When I would use view is only when showing fresh data out of other fresh data. In very, very simple problems. And when it gets more complicated - you always switch to new table.
So do not be afraid to go into it. Having one summary table with faster access is very pretty solution and it's a sign of well formed database.
Take care of the design of this table - so when business logic changes - you do not need to change everything from one stone in this table. And then everything will be OK!
I'm for the new table in this situation. The view has many disadvantages - performance clearly, complexity, and logic lock in. However, IMHO the over-arching reason is that as the underlying data changes, so the value in your view will change also. In most instances this is a good thing, however, with financial operations isn't it better to have a fixed record of what occured.

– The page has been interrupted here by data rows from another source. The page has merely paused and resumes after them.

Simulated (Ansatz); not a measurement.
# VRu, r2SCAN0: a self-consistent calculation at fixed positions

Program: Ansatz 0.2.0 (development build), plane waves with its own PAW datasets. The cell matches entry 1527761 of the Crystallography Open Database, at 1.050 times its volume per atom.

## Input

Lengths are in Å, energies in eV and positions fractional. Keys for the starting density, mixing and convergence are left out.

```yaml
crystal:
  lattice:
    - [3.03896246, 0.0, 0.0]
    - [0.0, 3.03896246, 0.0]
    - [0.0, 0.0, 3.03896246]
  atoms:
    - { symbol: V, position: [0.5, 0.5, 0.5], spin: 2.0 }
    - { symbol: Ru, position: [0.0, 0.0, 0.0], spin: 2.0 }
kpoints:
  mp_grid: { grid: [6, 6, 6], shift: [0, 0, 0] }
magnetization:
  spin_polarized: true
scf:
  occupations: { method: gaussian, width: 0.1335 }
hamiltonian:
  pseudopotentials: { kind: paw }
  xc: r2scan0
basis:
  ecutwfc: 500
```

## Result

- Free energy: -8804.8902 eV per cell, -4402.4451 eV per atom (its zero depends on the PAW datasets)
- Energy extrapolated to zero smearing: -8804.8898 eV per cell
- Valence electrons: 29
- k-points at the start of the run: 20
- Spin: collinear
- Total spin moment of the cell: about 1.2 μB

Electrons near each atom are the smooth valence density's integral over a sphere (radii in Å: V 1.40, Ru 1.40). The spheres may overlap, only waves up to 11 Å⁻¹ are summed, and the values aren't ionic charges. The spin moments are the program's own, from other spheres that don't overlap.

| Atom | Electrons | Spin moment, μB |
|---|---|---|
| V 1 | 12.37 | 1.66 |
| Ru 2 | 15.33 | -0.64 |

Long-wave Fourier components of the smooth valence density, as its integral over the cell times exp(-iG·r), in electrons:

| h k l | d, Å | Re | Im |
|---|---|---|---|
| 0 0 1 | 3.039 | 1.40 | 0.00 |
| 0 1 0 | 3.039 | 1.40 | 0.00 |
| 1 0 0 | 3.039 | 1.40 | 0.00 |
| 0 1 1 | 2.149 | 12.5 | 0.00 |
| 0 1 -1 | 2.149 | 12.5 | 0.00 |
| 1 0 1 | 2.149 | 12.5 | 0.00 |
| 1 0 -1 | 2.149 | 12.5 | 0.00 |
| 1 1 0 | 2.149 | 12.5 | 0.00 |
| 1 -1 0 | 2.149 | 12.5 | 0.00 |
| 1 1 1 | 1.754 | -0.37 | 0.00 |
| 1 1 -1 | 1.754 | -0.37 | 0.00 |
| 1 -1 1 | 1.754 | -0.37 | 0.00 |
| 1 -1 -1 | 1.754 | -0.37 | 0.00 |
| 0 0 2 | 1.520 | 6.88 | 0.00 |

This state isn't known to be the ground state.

I always decide to have better normalization. In your case , though the view may be complicated , it's better to have that than the new table which has to be kept in sync with all the data changing operation.Plus the view would always be current while your end of business day table population would be only current for few hours a day.
Also , you have a bigger problem if the data in this table goes out of sync for whatever reasons.
As MrTelly alluded to, are you sure that your end result table really is a duplication of the view data? Or, is it actually a record of the final action taken as a result of the items in the view data.
For a clearer example, let's say that every time my gas tank gets to half-empty I buy $10 of gas. I write this down in a log. One day I buy my gas and write it in my log then later find out that my fuel gauge was broken and I really had 3/4 a tank of gas. Should I now erase the $10 purchase from my log because the underlying data (the level of gas in my tank) has changed? Ok, maybe that's not a clearer example, but hopefully it gets the point across. Recording the results is a different thing from recording the events that led up to the result. This is especially true in financial application. Therefore, I don't know that you're breaking normalization at all with storing the final outcome in its own table.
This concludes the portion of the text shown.